This condition of things, explaining as it does the Russophobia and the Germanophile attitude of the Vatican, should have shown clearly to Italians-at least to those Italians who feel the national necessity of combating everywhere the political power of the Vaticanthe way to be followed in the present crisis: namely, to draw close to the Czechs and Rumanians and to the Slavs of the south in the fight for the dismemberment of Austria, that is to say, the fight for the creation of an independent Bohemia, of a Great Rumania, and of a Great Serbia.

For what concerns the allies of Italy, the foundation

of a Serbo-Sloveno-Croatian unity is an absolute necessity, especially for England. As Lord Cromer, the great organiser of Modern Egypt, has explained, the Slav State of the south, like Belgium, is one of those KeyStates whose existence is vital for the maintenance of the equilibrium of power in Europe (Times,' Sept. 28, 1916). Only when German access to the Egean Sea is intercepted by a 'block' of some 12,000,000 Slavs, allied to Rumania and Italy, will England be sure of the eastern Mediterranean. England would defend the Isthmus of/ Suez, thenceforward, against Germany, by means of the new Slav State, on the line of the Drave. And in this respect Italy stands in the same position as England, because the line of the Drave blocks the road which Germany would take towards the Adriatic. The formation of a Serbo-Sloveno-Croatian State would, in and by itself, represent the failure of the whole Oriental policy of Austria and Germany. On the other hand, to keep Serbia, Montenegro and Croatia disunited is to leave open a way for the renewal of the eastern ambitions of Austria and Germany. Consequently, Austrian policy, from the Congress of Berlin onward, has been wholly directed towards the political, economic, and moral disintegration of the Southern Slavs, in order to remove every barrier towards the East that might stand in the way of German penetration.

The new State will touch Italy on the Adriatic; and now is the time to ask what would be the most convenient and reasonable frontier line to draw between these two powers; that is to say, the line which, while respecting the legitimate claims of both nations, would create friendly relations between the neighbouring inhabitants, and make possible that Italo-Slav alliance which the new Europe will so much need to defend the southern routes against every new attempt at German conquest.

The problem is by no means easy to settle. There does not exist in the eastern Adriatic region any clear national division between the parts inhabited by Italians and those inhabited by Slavs, for the two nations are almost everywhere mixed up together. The physical confines that might be satisfactory, from a military point of view, to both States, do not everywhere coincide with the line that, from the exclusively ethnical point of view,

would be the fairest; while the local hatred between the Italians and Slavs, perfidiously fomented in the last halfcentury by the Austrian Government, makes all reasonable discussion well-nigh impossible.

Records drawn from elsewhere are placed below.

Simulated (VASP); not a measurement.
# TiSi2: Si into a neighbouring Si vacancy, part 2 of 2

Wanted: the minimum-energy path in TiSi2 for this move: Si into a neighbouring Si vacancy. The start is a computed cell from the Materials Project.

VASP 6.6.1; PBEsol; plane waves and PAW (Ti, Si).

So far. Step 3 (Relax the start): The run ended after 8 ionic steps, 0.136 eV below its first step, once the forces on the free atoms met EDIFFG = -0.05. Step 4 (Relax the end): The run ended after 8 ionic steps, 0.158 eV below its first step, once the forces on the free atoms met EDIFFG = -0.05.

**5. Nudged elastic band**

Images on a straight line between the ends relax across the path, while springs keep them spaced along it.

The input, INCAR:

The Problem of the Julian Veneto.

In the Upper Adriatic, the lands in dispute between Italians and Serbians are: (a) the territory called by the Austrian Government the Küstelband and by the Italians the Julian Veneto (Venezia Giulia), that is to say, Gorizia, Trieste and Istria; (b) the territory of Fiume.

According to the Austrian census of 1910, the Gorizian region is inhabited by 154,000 Slovenes and 90,000 Italians. The district of Gradisca, to the south-west, is compactly Italian both in the towns and in the country; the north-eastern districts of Sesana, Tolmino, and Gorizia-except the town of Gorizia-are compactly Slav. But a political division which should coincide with this racial division would not be possible. The Slovenes live in the north, to the right of the Isonzo and on the nearer side of the old Austro-Italian frontier, in the province of Udine, while Italians dwell to the southward on the left bank of the Isonzo, and along the shore.

The political indivisibility of the racial zones is clearly revealed by a study of the topographical, economic and administrative centre of the whole region-Gorizia. This town, with a population of about thirty thousand, was inhabited in 1910, according to the Austrian census, by 50.57 per cent. of Italians, 36.84 per cent. of Slovenes, and 11.05 per cent. of Germans. Inasmuch as the Germans, being almost all Government functionaries, in active service or pensioned, would emigrate to more congenial surroundings if the Austrian régime disappeared, we can eliminate this element from our consideration. As to the proportions between Italians and Slovenes, they are probably rather more favourable to the Italians than the official statistics tend to make out. In Austria, in the regions contested by different races, the arithmetic of census-taking always favours the nationality which enjoys the favour of the presiding authorities.

* Census of 1900: 140,000 Slovenes, 81,000 Italians.